Do you get deja vu?
It’s been one month since the seismic swap that rocked the Kingdom.
The Sacramento Kings brass traded away franchise favorite and budding guard Tyrese Haliburton — in addition to Buddy Hield and Tristan Thompson — to acquire two-time All-Star Domantas Sabonis from the Indiana Pacers. Since that trade, Sacramento has gone 4-8 in what hasn’t been the dream team many had hoped would shake into place when Domas joined the squad.
In an interview with Sam Amick of The Athletic, the big man shared for the first time the extent of his feelings about being traded away from the team that turned him into a star. Sabonis shared that joining a new team, one of infamy, has been ‘exciting’ – and that he wants to re-up the Kings’ culture while thinking for the long-term.

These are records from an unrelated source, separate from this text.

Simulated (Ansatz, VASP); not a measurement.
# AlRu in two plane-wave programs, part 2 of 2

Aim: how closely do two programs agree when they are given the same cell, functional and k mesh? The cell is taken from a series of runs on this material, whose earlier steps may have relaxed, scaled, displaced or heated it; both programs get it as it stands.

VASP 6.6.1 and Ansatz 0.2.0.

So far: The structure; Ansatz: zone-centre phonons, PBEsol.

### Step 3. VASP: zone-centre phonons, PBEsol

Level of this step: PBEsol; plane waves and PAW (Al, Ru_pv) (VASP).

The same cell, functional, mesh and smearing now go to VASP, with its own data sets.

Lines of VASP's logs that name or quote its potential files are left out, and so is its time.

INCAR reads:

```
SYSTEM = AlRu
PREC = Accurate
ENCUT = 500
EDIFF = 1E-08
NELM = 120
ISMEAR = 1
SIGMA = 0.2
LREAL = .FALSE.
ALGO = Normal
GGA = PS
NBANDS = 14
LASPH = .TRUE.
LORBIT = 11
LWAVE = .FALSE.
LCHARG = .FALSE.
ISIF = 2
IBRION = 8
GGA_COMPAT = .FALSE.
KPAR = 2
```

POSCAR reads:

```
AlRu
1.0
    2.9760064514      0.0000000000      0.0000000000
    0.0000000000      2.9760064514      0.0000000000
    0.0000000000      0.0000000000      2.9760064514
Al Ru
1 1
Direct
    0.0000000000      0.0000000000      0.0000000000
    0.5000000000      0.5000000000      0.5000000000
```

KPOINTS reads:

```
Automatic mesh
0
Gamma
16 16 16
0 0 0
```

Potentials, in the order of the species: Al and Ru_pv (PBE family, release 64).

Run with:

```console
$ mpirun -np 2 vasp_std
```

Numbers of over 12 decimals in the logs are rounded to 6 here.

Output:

“I’m excited about the whole journey. It sucks that we have that (playoff) drought, but the fact that we can be part of something that can turn it around, you know, that’s the goal. Come in and change the perspective of this organization and what people think. We’re excited that we can be part of that and build it, you know? So I want to stay as long as I can. Everything has to go well, (but) I’m happy here.”
That everything Sabonis refers to in his talk with Amick are the reality of the matter: Sacramento only has Domas through 2024, when he becomes an unrestricted free agent. This puts the goal post at roughly two years for the Kings to gauge whether trading away Haliburton was a generational failure.
It’s nice on the surface to hear things like this from an All-Star. Sacramento knows what it is, the burden they shoulder as the joke of the association. But in this new crop of young players, we saw it with Hali and in De’Aaron Fox’s early years, there’s an emphasis on wanting to be the ones to steer the ship in the right direction. It’s not coming from ownership or personnel, so there really is a palpable feeling that it is up to the roster to prove to the Kingdom that they are better than their past, and furthermore, they are not the ones responsible for it.
With that said, we’ve seen dozens of players come into Sacramento and say these things. Best fans in the world, great atmosphere, wonderful community, etc. Domas’ positivity is certainly better than the alternative, no one is sitting out games or pouting for a trade, but the falsehood that this fanbase has been fleeced with for nearly two decades leaves a jaded taste in the mouths of many. Sabonis said it himself – everything has to go well.